The detention and arrest of children must only be considered as a last resort and must be conducted considering the condition of the child, U.N. rights office spokesperson Marta Hurtado said Friday.
France detained and interrogated children for hours last month on the claim of testing their inclination toward "radicalization."
In southeastern France's Albertville commune, three Turkish children and a child from North Africa, all 10 years old, were taken to a police station due to their answers in school on caricatures insulting the Prophet Muhammad.
In order to allegedly determine whether they could be radicalized, the children were interrogated for 11 hours at the station.
“The experience of detention has significant effects on children,” Hurtado told Anadolu Agency (AA).
Saying that many U.N. officials had previously reacted to France’s laws on the fight against terrorism, Hurtado said, “Human rights mechanisms of the U.N. in the past have voiced their concerns that the crime of ‘supporting terrorism’ cannot arbitrarily limit freedom of speech.”

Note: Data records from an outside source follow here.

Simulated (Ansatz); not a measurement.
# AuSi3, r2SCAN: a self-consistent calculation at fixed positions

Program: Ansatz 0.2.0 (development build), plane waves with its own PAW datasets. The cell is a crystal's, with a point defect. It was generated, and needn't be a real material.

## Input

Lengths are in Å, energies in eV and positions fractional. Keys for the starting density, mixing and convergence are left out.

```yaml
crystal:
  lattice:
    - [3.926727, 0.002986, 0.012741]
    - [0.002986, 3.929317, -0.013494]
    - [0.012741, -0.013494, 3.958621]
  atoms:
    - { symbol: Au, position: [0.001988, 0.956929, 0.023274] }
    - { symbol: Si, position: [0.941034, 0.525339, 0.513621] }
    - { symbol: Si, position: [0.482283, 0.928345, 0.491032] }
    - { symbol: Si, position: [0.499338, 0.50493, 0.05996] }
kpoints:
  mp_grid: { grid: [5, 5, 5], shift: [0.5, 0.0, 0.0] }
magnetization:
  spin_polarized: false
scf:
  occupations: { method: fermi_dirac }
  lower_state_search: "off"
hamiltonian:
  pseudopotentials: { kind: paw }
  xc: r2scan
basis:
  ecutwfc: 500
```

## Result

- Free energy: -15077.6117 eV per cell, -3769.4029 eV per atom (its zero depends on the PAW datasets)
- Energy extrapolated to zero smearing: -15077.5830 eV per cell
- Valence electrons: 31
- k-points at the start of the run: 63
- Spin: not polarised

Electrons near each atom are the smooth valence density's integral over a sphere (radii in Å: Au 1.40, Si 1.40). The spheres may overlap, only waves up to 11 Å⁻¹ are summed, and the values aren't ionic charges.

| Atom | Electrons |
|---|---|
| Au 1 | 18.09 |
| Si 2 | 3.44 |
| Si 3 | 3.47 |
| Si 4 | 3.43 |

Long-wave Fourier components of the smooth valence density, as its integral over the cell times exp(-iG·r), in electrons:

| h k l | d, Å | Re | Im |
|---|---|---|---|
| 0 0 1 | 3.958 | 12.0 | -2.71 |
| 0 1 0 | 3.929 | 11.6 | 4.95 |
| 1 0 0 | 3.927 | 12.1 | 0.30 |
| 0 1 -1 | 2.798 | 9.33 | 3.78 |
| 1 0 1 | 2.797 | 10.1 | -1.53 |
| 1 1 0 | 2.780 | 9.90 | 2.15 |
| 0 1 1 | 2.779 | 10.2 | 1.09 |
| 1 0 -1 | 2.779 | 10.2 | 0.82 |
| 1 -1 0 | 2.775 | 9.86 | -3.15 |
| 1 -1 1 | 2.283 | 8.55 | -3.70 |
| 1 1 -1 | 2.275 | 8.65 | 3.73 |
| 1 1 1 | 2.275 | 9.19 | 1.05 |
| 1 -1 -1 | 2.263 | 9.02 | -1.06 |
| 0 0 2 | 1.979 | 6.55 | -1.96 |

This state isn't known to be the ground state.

France recently launched an extensive witch hunt against the Muslim community following French President Emmanuel Macron calling Islam a problematic religion that needs to be contained. Many nongovernmental organizations (NGOs) and mosques have been shut down in the last few weeks while assaults against Muslims have peaked.
The debate over the role of Islam in France, however, became more intense after the beheading of teacher Samuel Paty, which prosecutors say was carried out by an 18-year-old Chechen who had contact with a terrorist in Syria.